The publication that launched a thousand copycats, cult zine Cheap Date’s influence can still be felt today. Model KAREN ELSON chats to co-founder BAY GARNETT about her outspoken, unapologetic and altogether fun creation

Interview by Karen Elson  Introduction by Ross Aston


Still life photography by David Farago

Most of us just eat a slice of toast and pretend to read the paper at our breakfast tables, but at theirs Bay Garnett and her friend Kira Joliffe cooked up Cheap Date, a zine that went on to embody the rebellious mood of the early Noughties. In every issue, alongside fake high-fashion ads for thrift stores and irreverent styling tips, were how-to guides to vintage shopping before it became A Thing. Here, regular Cheap Date collaborator Karen Elson speaks to Bay about the lasting legacy of the seditious anti-mag that stuck two fingers up at the fashion machine. 

Karen: For me, the early 2000s were all about Cheap Date. How did it come about?

Bay: I was doing some work experience at Tatler and I hated it! I mean, I can’t tell you how much I hated it. I walked off the job, it was that bad. I left the office for lunch one day and never returned. The next day, I was sat at the kitchen table with my friend Kira Joliffe talking about what had happened, and she just said, “Why don’t we do a magazine that’s about the stuff that we believe in, that we actually like?” And voilà! That’s exactly what we did. It was very straightforward.

K: You collaborated with the likes of Glen Luchford and other major names, but there was never any preciousness about the work. I always remember how much fun it was making the magazine. 

B: Yes, it really was! I’m so happy that that’s one of the things you took from that time. I would do things like wait outside the studio until Craig McDean had finished shoots for American Vogue and I’d go up to him with this bin liner full of clothes and ask him to shoot something for Cheap Date. We would shoot something super-fast and impromptu. We’d just go for it. All these people would do things as favours and for no money – it was just a bunch of friends all putting stuff together, rather than some big formalised setup. 
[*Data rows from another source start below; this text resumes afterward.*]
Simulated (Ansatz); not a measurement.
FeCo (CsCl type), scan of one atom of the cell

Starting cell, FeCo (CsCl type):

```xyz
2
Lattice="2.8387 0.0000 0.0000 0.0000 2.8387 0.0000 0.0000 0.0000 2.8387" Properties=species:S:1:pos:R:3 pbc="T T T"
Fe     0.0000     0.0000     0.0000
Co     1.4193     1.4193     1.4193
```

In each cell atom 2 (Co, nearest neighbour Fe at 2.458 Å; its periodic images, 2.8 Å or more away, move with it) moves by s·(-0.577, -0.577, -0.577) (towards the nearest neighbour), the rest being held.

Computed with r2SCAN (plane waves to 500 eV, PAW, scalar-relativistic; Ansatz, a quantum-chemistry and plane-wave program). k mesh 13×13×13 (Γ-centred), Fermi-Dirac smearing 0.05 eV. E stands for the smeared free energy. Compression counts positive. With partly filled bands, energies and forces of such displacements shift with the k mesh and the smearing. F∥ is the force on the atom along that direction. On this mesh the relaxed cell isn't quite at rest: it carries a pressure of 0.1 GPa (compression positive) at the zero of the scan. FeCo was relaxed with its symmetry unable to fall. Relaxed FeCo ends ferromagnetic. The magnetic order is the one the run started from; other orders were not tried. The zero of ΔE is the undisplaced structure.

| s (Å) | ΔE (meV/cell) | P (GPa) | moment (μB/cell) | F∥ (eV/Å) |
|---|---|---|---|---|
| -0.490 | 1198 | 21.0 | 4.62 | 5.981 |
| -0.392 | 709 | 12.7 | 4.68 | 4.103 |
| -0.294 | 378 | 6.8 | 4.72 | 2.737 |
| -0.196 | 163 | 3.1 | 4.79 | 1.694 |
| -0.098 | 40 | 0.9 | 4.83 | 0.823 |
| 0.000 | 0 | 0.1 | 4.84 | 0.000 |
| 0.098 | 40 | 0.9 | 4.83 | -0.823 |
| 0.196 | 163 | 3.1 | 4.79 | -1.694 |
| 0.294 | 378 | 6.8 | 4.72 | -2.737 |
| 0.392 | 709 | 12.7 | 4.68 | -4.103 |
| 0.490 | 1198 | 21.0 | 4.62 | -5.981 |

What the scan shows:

All still life by David Farago


K: I loved the fake advertisements in the magazine, too – they were genius! You’d create what at first appeared to be a high-fashion, luxury ad but when you looked closely it would be for a thrift store. How did they come about?

B: I was thinking a lot about the dynamics of power and brainwashing in advertising, and suddenly it clicked. Making fake ads seemed so subversive, flipping the capitalist sales script. We used thrift-store and second-hand clothes to style images that we shot with the same budget and polish as a conventional fashion ad with amazing photographers. It had to be done like this – they couldn’t have looked second-rate, otherwise it wouldn’t have been a successful illusion.

K: Do you remember when you shot me as a Cheap Date pinup? 

B: Of course I do! I loved, loved, loved it. We were doing that Vogue shoot in Marfa, Texas, right? I was styling and when the shoot was finished, we went up to your hotel room and we took loads of photographs on a crappy old point-and-shoot. The whole thing had something so Southern-belle about it and felt so special.


Unpublished Cheap Date pinup outtake of Karen Elson, 2012, by Bay Garnett


K: Who would you shoot for a pinup today? 

B: The first girl we shot as a pinup was Chloë Sevigny, and I’d love to do her again. Taylor Swift and Lena Dunham would be brilliant.

K: Do you think Cheap Date is still relevant today? 

B: It’s been nearly 20 years since we made it. I think fashion photography and styling has moved into a more lo-fi way of documenting and presenting fashion so the aesthetics of Cheap Date have a new relevancy. Also, as print becomes a more niche industry with new issues to tackle and budgetary constraints, the Cheap Date way of creating has become more commonplace. We didn’t have a bean when we were making Cheap Date. We were forced to find creative ways to do it, and you know what? It was so much better for it.